Brazil's Ibovespa stock index rose Monday after a preliminary agreement between the U.S. and Iran to end conflict and reopen the Strait of Hormuz [1].
The agreement is significant because it aims to reduce geopolitical risk and secure a critical global shipping lane, which typically stabilizes international markets.
Market reactions varied across reporting sources. CNN Brasil said the index rose more than 1% [1], while MSN said there was a smaller increase of 0.17%, bringing the index to 177,600 points [2]. The disparity in reporting reflects the volatility of the market's response to the news.
Individual stocks showed divergent trends. Vale shares rose 3.8% [3], while Petrobras shares fell more than 4% [3]. The decline in Petrobras shares likely reflects the market's anticipation of lower oil prices as tensions ease in the Middle East.
Currency markets also showed conflicting data. CNN Brasil said the U.S. dollar was R$5.05 [1], while MSN said the rate was R$5.00 [2]. These fluctuations occur as investors weigh the benefits of global peace against local economic indicators.
Other reports indicate that market expectations regarding this agreement surfaced as early as May 21 [2], and May 28 [4]. Veja said expectations of the deal were already influencing the index on June 12 [5].
The B3 exchange in São Paulo continues to track these developments closely as the global community awaits the full implementation of the peace terms [1, 2].

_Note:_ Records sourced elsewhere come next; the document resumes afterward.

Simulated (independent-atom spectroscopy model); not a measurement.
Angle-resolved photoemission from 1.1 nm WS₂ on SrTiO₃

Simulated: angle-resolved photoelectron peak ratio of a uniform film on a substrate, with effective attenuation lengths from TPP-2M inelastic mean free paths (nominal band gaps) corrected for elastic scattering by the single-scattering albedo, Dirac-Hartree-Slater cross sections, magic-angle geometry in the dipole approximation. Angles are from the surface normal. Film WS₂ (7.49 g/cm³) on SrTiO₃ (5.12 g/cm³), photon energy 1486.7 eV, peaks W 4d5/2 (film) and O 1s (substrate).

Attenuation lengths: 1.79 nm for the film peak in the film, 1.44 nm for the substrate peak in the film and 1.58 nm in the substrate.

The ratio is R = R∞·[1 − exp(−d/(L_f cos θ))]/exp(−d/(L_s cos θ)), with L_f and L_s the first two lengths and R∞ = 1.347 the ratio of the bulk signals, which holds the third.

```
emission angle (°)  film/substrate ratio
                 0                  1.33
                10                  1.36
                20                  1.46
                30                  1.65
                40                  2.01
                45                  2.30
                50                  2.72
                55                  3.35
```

“Ibovespa rose after a preliminary agreement between the United States and Iran to end the conflict.”
The rally in the Ibovespa underscores how sensitive emerging markets are to geopolitical stability in energy-producing regions. While the broad index rose on the news of peace, the sharp drop in Petrobras shares suggests a direct correlation between reduced Middle East tensions and a projected dip in global oil prices, which can negatively impact energy-heavy portfolios.